Thackara on urban sprawl: "it just happens—or so it appears"

While we were participating with Alex Manu in building a thinkmap on car-driven cities, I thought about this great quotation from John Thakara's In the Bubble (Thackara, 2005, 5 or here

"We’re being swept into unknown and dangerous waters by accelerating economic growth.... Our natural, human, and industrial systems, which evolve slowly, are struggling to adapt. Laws and institutions that we might expect to regulate these flows have not been able to keep up.

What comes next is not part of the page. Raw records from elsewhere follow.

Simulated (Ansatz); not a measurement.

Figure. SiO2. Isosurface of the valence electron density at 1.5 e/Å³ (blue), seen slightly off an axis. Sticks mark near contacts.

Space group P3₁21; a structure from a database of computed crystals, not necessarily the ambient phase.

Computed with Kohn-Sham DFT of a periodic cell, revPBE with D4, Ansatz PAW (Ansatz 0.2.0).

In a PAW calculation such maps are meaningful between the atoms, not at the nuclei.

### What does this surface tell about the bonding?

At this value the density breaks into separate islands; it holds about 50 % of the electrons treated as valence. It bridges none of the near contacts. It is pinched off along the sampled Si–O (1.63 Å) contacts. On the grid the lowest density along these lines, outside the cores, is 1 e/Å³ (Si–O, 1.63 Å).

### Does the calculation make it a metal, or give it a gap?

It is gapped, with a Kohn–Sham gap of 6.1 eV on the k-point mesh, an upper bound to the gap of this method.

"A good example is what is inaccurately described as mindless sprawl in our physical environment. We deplore the relentless spread of low-density suburbs over millions of acres of formerly virgin land. We worry about its environmental impact, about the obesity in people that it fosters, and about the other social problems that come in its wake. But nobody seems to have designed urban sprawl, it just happens—or so it appears. On closer inspection, however, urban sprawl is not mindless at all. There is nothing inevitable about its development. Sprawl is the result of zoning laws designed by legislators, low-density buildings designed by developers, marketing strategies designed by ad agencies, tax breaks designed by economists, credit lines designed by banks, geomatics designed by retailers, data-mining software designed by hamburger chains, and automobiles designed by car designers. The interactions between all these systems and human behavior are complicated and hard to understand—but the policies themselves are not the result of chance. “Out of control” is an ideology, not a fact."